Monday, October 03, 2011

Cory Maples's Golden Ticket

Jason Mazzone

Tomorrow the Supreme Court will hear oral argument in Maples v. Thomas. I blogged about the case earlier this year.

Petitioner Cory Maples was convicted of murder and sentenced to death in Alabama. Because of a screw-up in the mail room of a major law firm representing Mr. Maples pro bono, he missed the deadline to appeal the denial of his state petition for post-conviction relief. When Mr. Maples subsequently filed a federal habeas petition, the district court dismissed the petition on the ground that it was procedurally defaulted and there was no cause to excuse the default. The 11th Circuit affirmed. Mr. Maples argues that the default should be excused and his federal habeas petition allowed to proceed.
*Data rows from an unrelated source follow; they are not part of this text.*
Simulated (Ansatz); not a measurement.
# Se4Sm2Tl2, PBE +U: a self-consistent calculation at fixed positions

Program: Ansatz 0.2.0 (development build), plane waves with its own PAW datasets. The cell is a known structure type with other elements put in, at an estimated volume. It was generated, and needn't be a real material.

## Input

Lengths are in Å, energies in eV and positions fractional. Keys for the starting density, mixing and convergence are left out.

This case is an easy one to call. A mailroom foreclosing federal review in a death penalty case will not sit well with a majority of the Court. The Court is therefore very likely to reverse the 11th Circuit. But this is also a bad case in which to do anything more than to give the petitioner (as the Court sometimes does) a golden ticket. It will be very hard for the Court to craft general standards about when administrative errors in law offices constitute cause for a procedural default. The result, then, will probably be a decision that helps Mr. Maples but virtually nobody else. And if the Court does decide to create general standards, the result won't be pretty: expect an opinion that provides little practical guidance to lower court judges.